Gary, our C-3PO-masked bandleader, had taken acid that first night and got it in his head that the mother and the father were holding the daughter captive and making her play drums against her will, so during their performance, he tried to stop them by sticking his head through the curtain and trying to get the daughter’s attention so he could free her from playing. Fortunately, he never ran out and grabbed her. I guess even on acid, he was respectful of boundaries.
When we started to do the show weekly, we performed it at the UCB Theatre in Chelsea, right around the time it moved there from its original location. That theater had about one hundred seats and had taken over the space from a small repertory theater. The most interesting shows were the ones where the audience (for our show) was split between a smattering of friends and then a few older couples who thought they’d be seeing a show staged by the previous repertory theater and never checked that the theater had changed to an improv comedy venue. I’m not certain which I enjoyed more: the disdain from children’s parents or the disdain from confused old folks wondering why they were seeing Wyatt Trash and not Hedda Gabler. Although there were parallel Freudian themes.

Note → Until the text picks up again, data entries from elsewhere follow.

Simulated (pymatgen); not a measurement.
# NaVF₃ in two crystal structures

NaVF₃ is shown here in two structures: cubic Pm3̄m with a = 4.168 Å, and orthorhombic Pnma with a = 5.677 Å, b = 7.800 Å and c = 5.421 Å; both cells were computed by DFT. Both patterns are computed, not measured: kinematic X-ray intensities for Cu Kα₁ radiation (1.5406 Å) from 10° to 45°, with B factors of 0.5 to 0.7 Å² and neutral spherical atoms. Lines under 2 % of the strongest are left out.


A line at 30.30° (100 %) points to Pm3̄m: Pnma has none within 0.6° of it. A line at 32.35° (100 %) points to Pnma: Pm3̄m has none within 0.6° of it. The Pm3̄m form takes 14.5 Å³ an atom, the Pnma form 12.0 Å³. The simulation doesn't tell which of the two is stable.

As we kept doing the show, our audience didn’t exactly swell. It more just smoldered. Typically, with this kind of project, you see some returns for your efforts, as word of mouth would start to spread and audiences would start growing in size. And I’m not saying there wasn’t incremental progress, but on the whole, most shows were not well attended. But this wasn’t exactly unfamiliar territory.
Once, when I was in a sketch troupe in Boston called Cross Comedy, we came to New York City to do a run at a small theater in a Midtown black box theater, and the first show’s audience consisted solely of my aunt. Literally, only my very Jewish aunt Marion, sitting at a front-row table basically touching the stage. The rest of the room was empty.
We noticed this only moments before the show because we were all in the green room, and then one of the members of the group went to check out the crowd and returned to say, “You all will want to see this.” When we discovered the empty theater but for the older woman in the front, and I recognized that older woman as my aunt Marion, I begged them to consider canceling, but we were rehearsing for an industry show (to present to television executives) so the rest of the group insisted on doing it.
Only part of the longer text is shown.